Eunice & Sabrina Moyle on Finding Your Happy Place and Coming Back to It

What is art? Is it necessary? Why?

SM: Art is the expression of elation, observation, and imagination in a tangible, virtuosic form that delights fellow humans. It makes life worth living!

EM: It is one of the most joyful expressions of life. It’s all the things – movies, music, drawing – that make humans unique and sets us apart from animals… the fact that we find joy in things that are beyond mere survival.

Stacy D. Flood on Never Losing Your Sense of Awe

Why do you get up every morning?

To create and experience art. Period. That’s it. I’ve learned that the planet is perfectly capable of spinning without my input, but hopefully someone on it will read something of mine, or watch one of my plays, and for a moment the world will spin a bit more slowly, with a little less inertia, so they can enjoy or contemplate it for a breath.

Aaron Qayumi on Letting Go of the Idea that Anything Can Possibly Stop You from Doing Something that You Want To Do

What is the relationship between your identity and your desires? Perhaps related, perhaps not: why is sex (un)important to you?

My identity is a shell that I wear like a hermit crab, and change from time to time. My desires are what move me forward from one place to another, and when they get big enough they inspire me to look for a new shell. Sex is important because I always desire it, and because being naked is a brief relief from the weight of wearing an identity-shell.

Alec Scott on Reaching Through Time, Grabbing You by the Lapels, and Saying, This is How it Was, This is How it Is

If you could live in your ideal society, what would your average day be like?

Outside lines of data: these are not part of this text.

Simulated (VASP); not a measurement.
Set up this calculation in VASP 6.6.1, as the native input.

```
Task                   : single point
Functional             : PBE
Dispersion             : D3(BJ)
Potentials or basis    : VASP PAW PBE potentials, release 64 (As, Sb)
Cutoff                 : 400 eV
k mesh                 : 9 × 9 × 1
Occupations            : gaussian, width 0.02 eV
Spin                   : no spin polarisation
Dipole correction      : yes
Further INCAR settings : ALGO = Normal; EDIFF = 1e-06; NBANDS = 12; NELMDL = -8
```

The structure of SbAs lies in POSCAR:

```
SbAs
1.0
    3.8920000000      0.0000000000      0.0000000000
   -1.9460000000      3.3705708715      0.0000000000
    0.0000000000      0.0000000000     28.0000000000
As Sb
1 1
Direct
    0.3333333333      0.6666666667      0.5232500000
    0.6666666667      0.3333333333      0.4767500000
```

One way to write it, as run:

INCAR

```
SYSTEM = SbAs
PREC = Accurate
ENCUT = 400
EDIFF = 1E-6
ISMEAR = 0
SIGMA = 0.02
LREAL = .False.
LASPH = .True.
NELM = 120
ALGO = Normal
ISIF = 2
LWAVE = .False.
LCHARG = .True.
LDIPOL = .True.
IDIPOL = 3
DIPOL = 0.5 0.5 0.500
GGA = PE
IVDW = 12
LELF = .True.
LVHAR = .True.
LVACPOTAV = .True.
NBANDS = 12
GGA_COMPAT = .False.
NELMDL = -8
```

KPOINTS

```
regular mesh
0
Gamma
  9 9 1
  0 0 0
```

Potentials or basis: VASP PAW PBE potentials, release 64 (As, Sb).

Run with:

I liked the life an uncle and aunt built, in England. They both started their careers in publishing in London, but then moved to the countryside where both were more at home. He became a garden writer, an eminent one, and she often edited his work – as well as that of others. They worked hard in the mornings, he in a shed out back, her inside, her making a nice, simple lunch for the pair of them. They’d often play a game of backgammon early afternoon, then go back at it. A late afternoon walk would get the best of the day’s light. In the evenings, they often had company. They worked hard, together, on projects that mattered to them. They both had – and she still has – this curiosity and openness to surprises – that idea that Walt Whitman lifted from a Roman poet, that nothing human is foreign to me. A day with some good engaging work, some walking, some talking, some eating, some music, some of it spent alone, some in good company – that seems a good day.

Evette Davis on Self-Expression that Demands Engagement

Do you consider yourself successful? Why?

Now is an excellent time to ask this question. I do, but not for the reasons I would have said a few years ago. I consider myself successful because I’m living the life I want, surrounded by the people I want in my life, and am able to express myself both professionally and creatively. What a gift. It reminds me of a scene in the movie Fried Green Tomatoes when Kathy Bates hits the car belonging to a set of women who have been taunting her about being younger and faster. She said, “Yeah, well, I have more insurance.”